The El Paso County Commissioners Court on Nov. 3 approved a multi‑part motion directing county staff to take immediate steps to respond to local food insecurity linked to a federal SNAP disruption and the government shutdown.
Background: Commissioner Stout opened the item by describing reduced SNAP benefits and the county’s particular exposure because of the region’s high concentration of federal civilian employees. He said the court should explore emergency actions and partnerships so “no one in El Paso goes hungry.” Community speakers, business leaders and nonprofit directors told the court the situation was already affecting households and local businesses.
What community speakers reported: Melissa Santos, director of finance and marketing for Food City, provided store‑level metrics: at two Food City stores SNAP/EBT accounted for 16% and 31% of sales at the named locations; Food City reported a multi‑year decline in SNAP sales and said it had launched a gift‑card program (Food City contributed $1,000 and raised $8,500 in donations) that had helped 233 households but had received about 1,500 applications before the application portal was paused for capacity. Chris Yackel, from El Paso’s Fighting Hunger Food Bank, said the food bank purchased roughly $100,000 of food last week (expected to last about two weeks) and has “maybe a half‑million left” in immediately deployable purchasing funds; the food bank had assembled about 2,000 emergency boxes for impacted families. Nonprofit operators (No Lost Food, Desert Spoon Food Hub) described volunteer and logistics needs and urged a decentralized network of community access points.

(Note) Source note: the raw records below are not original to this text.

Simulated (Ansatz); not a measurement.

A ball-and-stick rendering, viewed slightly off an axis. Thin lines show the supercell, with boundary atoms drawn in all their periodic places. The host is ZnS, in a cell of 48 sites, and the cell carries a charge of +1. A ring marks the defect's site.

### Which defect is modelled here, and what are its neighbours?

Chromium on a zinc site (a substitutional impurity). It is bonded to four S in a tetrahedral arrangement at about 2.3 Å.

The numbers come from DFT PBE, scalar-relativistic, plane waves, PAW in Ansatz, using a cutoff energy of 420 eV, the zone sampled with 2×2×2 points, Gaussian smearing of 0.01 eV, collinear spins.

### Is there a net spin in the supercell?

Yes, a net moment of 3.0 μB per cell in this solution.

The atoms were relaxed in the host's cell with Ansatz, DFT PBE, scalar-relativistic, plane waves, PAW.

Court action: the court approved a motion (read into the record by the county attorney’s office) that included directed legal review and outreach and short‑term program and procurement steps. The motion, carried on a recorded vote, authorized the county attorney to review all legal actions related to a response to food insecurity; directed county government affairs to send a letter to the federal and state delegations and the governor asking for action (including that the state consider using reserves to address the gap); directed county administration to bring back options and to convene an internal/external stakeholder group; authorized the Community Services Department to implement a temporary electric assistance program (TEAP) effective Nov. 1, 2025 through Sept. 30, 2026 or until funds are exhausted; authorized immediate acceptance of donations pursuant to Texas Local Government Code §81.032; and authorized the county administrator to use a purchasing exemption to preserve or protect public health and safety related to food security.
Why commissioners acted: presenters and commissioners framed the measure as an urgent local response to an externally caused interruption of federal food benefits, with local businesses, the food bank and community foundations already deploying limited resources. Court members emphasized the need to support and coordinate existing nonprofit and private sector efforts and to alert the state and federal delegations.
Next steps and resources: the El Paso Community Foundation said it had established a fund and pre‑vetted a list (~6,000 people) and was coordinating gift‑card and direct assistance distribution with partners; Project Bravo and local nonprofits were named as operational partners. County staff will accept donations immediately, convene the stakeholder group and return with additional options and reports to the court. Several private businesses and nonprofits were listed on the record as already providing free meals or care packages (Food City, Weirdo’s Bakery & Cafe, Old Sheepdog Brewery, Mexican Candy Lady, Cafe Piro, Rosie’s, Fight Hunger Food Bank and local school meal programs).